Quote:
Originally Posted by
patrickBOOTH 
Question: Wines that have a very pronounced "oaky" flavor does this mean they were held in oak barrels longer, or does new vs old oak, or French vs American oak play a part as well? I would think new oak would deposit much more oakiness than old. Also, does wine age in oak the same way it would in a bottle if the conditions are correct?
The biggest factor in a perceived "oaky" taste is a high percentage of new oak. If you use 70% new French barrels, its still going to taste like a board for a couple of years. Oak barrels become neutral by (roughly) the third or fourth fill, after which they don't really contribute oak flavor or tannin to a wine.
I'm not really sure what the relationship between the amount of time a wine was held in new barrels and what it gets out of the barrel - I imagine there's a ceiling on what a wine is able to extract, so it probably doesn't matter so much if you keep them in new barrels for 18 months or 24, at least where extraction of oak flavor is concerned, which isn't your main goal anyway.
With regards to American oak vs French - in general terms French has a finer, more subtle taste due to a considerably finer grain, but there's American oak and there's American oak, and American coopers are getting better sources of wood, so some American oak barrels are much less brash than others. Also, American oak generally introduces more vanilla and spice flavors. Europeans, especially the Spanish, still buy plenty of American oak for barrels. It depends on what you're going for. French oak isn't universally "better."

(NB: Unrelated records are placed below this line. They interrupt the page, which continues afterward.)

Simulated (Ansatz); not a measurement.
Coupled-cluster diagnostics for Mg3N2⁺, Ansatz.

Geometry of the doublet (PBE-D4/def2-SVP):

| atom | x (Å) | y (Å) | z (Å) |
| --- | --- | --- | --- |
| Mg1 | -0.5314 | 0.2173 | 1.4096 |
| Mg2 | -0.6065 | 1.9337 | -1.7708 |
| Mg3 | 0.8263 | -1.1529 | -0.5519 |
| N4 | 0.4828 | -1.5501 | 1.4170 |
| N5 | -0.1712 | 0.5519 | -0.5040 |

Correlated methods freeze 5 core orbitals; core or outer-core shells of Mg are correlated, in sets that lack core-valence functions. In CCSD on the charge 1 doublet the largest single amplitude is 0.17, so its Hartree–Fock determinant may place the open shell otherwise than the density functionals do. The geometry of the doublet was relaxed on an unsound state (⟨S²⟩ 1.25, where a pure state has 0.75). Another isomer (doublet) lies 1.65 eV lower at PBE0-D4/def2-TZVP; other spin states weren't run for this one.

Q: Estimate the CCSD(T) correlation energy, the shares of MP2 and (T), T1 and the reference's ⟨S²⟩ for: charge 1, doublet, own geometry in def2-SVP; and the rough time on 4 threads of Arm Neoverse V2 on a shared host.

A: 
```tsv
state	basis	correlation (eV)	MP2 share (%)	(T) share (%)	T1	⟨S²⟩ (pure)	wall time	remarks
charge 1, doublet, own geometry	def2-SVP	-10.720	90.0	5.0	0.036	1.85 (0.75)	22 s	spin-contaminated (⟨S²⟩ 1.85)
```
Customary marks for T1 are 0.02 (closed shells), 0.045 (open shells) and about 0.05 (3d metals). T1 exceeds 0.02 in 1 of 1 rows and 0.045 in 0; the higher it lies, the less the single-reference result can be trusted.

Barrel aging is different than bottle aging and its dependent on the size of barrel as well. Barrels are porous and allow evaporation and oxygen access to the wine. The standard ~225 liter/60 gallon barrel has a lot more relative surface area than a 500 liter puncheon, so thats a factor. When wines are in barrel you have to top them up about once a month for several months. Bottle aging is a bear of a topic. I suppose one of the most important factors is that by the time a serious wine is going to bottle for aging, its had a chance to develop in a more oxygen-rich environment (the barrel) and the bottle will be a different set of conditions. One of the big changes that occurs over time in bottle is the lengthening of tannin/polyphenol chains to the point that they fall out of solution (sediment), which softens the wine.